Pushing cars in that manner was something I remembered as a common occurrence of that time. But the fun of this scene disappeared as the Kuia drove away and left all the mokopuna to fend for themselves for a week. At that point the familiarity merged with all the negative stereotypes of our people that have been the basis for so many films in this country. And sadly that feeling never changed for the remainder of the film. Rather, I sat wondering why such a film even needed to be made. Earlier reflections of Once Were Warriors came flooding back. I had entered into the world of lame stereotypes yet again and felt an instant disappointment.'
Leonie Pihama reviews Taika Waititi's film Boy in the Media Studies Journal of Aotearoa New Zealand, 2012.
THE 2010s AND LANGUAGE BATTLES
The Native Schools Act of 1867 decreed that Māori children should be taught in English and they were punished for speaking their own language. The language withered and it was not until the 1980s that strenuous efforts were made to keep it alive. Thirty years later, there is increasing use and acceptance of Te Reo among Pākehā but some commentators still insist it is irrelevant.
'It makes Come Dine with Me look like classical Shakespeare, and if you think the language is too difficult the show comes with its own list of lingo, dumbo subtitles to make sure you haven't missed one scintillating witticism of the cuzzie bros and their wahines' utterances.'
Jane Bowron reviews The GC for Stuff in 2015. The reality show started life as a NZ On Air-funded documentary series called Golden Mozzies, about seven Māori families living on Australia's Gold Coast.
'They had been to a piss up on a neighbouring island (probably Hawaii) and had got lost on the way home. Throwing their 'navigator' overboard in a fit of pique hadn't helped and when they arrived they were, to put it mildly, somewhat out of sorts and of a belligerent disposition. This regrettably led to the immediate extermination and in many cases consumption of the previous inhabitants. As KFC hadn't arrived yet and the Maoris had eaten all the Moas feeding the family at times was a bit of a problem.'
Balclutha fishing lobbyist Nelson Cross explains early New Zealand history in a newsletter in 2016. He was immediately sacked from his position on the South East Marine Protection Forum.
'Maori Language Week, now a permanent annual fixture, is one of those occasions when our determination to give no offence blossoms into the urge to grovel. This year was the best yet, with media apologists the length and breadth of the land prostrating themselves before the holy altar of te reo. Radio New Zealand took the prize, in a seven-day fiesta of cringing servility that, were Billy T James still with us, would have provided him with material forever.

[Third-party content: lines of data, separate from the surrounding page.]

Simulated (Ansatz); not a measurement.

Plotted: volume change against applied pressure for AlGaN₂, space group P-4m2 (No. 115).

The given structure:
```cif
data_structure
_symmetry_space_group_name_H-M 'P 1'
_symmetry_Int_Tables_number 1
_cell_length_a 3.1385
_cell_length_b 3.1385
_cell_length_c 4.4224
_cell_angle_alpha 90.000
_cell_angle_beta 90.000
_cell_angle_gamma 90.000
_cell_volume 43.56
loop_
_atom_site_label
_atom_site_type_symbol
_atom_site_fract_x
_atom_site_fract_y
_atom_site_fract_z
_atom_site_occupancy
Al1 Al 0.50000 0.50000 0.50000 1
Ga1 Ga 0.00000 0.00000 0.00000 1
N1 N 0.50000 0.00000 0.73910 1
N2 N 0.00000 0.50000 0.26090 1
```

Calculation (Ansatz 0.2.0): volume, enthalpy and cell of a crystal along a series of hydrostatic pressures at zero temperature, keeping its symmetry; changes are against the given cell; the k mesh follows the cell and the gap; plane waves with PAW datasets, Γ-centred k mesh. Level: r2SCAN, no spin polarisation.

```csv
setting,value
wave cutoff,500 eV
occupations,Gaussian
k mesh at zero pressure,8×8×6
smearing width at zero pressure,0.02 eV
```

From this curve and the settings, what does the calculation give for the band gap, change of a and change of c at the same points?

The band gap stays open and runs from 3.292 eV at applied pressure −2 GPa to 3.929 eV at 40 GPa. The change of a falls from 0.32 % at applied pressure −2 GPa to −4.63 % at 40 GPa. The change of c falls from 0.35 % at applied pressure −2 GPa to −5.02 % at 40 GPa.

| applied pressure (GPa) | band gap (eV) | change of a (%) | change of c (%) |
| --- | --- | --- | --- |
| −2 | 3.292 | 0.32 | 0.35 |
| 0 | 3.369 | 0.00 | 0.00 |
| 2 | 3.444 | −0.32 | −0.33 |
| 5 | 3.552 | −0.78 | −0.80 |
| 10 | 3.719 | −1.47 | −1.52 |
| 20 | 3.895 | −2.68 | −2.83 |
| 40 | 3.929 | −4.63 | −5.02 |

For the last couple of years, of course, RNZ has been ahead of the pack in obsequiousness. Everything indigenous is sacrosanct, and even formerly redoubtable interviewers now shrink from the slightest demur when boring bigots drone on about the mana of all things native.
The whole business has become surreal. One morning, for example, a couple of Maori snowflakes were banging on about the terrible grief they were suffering from the mispronunciation of their names. Not only were they themselves being insulted by this, but so were their ancestors, the whole tribal boiling of them, right back to the first canoe.'
Columnist Dave Witherow in the Otago Daily Times, 2017.
'It is not a government's job to go round saving languages.
Why not? Because you have to ask yourself why it's in trouble. And the answer is simple: People don't want to bother with it. It's not like they don't have the choice. It's not like they haven't had the choice forever … And if you forced kids to learn it they would learn at the expense of what? Maths? History?'
Mike Hosking in the New Zealand Herald, 2018.